Savings and Investment in a Global Economy.

AuthorHellerstein, Judith

Americans' disenchantment with their country's trading arrangements has increased along with its trade deficit. Comments made by government officials attributing the deficit to unfair trading practices of other nations, especially Japan, are one example. Some officials have argued that trade deficits are a result of the United States's inability to compete in the global marketplace and have sought to correct the situation by restricting imports or by redirecting U.S. industrial and trade policies to promote the strategic position of U.S. firms in the international economy. But to understand how to reduce the trade deficit, one must first figure out why it exists.

In Savings and Investment in a Global Economy, Barry Bosworth analyzes the causes of the trade imbalances of the 1980s and argues that these imbalances are not the result of microeconomic factors (i.e., unfair trading practices) but rather of macroeconomic changes in savings and investment in the developed world. Through a highly detailed technical and statistical analysis of the economies of 15 industrialized countries, Bosworth demonstrates that changes in domestic savings and investment rates in these countries led to changes in interest rates, exchange rates and trade balances. He explores the reasons why savings and investment rates have declined and whether the recent volatility in exchange rates is cause for concern, or simply an integral part of international adjustment to differing savings and investment rates.

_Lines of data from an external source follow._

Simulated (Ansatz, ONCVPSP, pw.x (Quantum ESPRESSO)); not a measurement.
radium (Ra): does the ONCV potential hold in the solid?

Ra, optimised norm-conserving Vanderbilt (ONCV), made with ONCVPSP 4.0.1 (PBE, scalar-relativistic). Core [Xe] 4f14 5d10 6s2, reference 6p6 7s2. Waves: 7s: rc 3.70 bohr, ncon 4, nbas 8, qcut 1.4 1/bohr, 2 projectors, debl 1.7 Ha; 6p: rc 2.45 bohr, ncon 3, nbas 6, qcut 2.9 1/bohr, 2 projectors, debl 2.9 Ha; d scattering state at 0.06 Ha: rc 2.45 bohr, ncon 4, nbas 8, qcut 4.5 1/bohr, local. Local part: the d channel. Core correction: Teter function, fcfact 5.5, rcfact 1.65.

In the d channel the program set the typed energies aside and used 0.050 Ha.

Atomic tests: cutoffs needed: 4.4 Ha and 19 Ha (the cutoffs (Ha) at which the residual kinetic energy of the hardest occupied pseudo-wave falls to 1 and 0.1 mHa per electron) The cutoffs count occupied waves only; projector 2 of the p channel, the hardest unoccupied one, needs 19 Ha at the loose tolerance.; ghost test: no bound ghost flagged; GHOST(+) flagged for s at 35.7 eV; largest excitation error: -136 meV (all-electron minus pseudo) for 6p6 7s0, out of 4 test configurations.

In Bosworth's view, the impact of foreign economic events on its own economic welfare has shown the United States that it can no longer formulate domestic economic policies without examining how these policies affect its relationships with other countries. Although the integration of the global economy has been a goal of American foreign policy, Americans have been slow to recognize the changes caused by this shift towards globalization. An economic policy that only includes trade in goods or services is no longer valid because it fails to include a linkage with financial markets. Domestic policy makers must consider the international economy: for example, exchange rates, current account balances, market capitalization and the movements of capital across borders. Moreover, past policies that had been successful in stabilizing jobs and incomes in a relatively closed economy often have drastically different results in an open global trading system.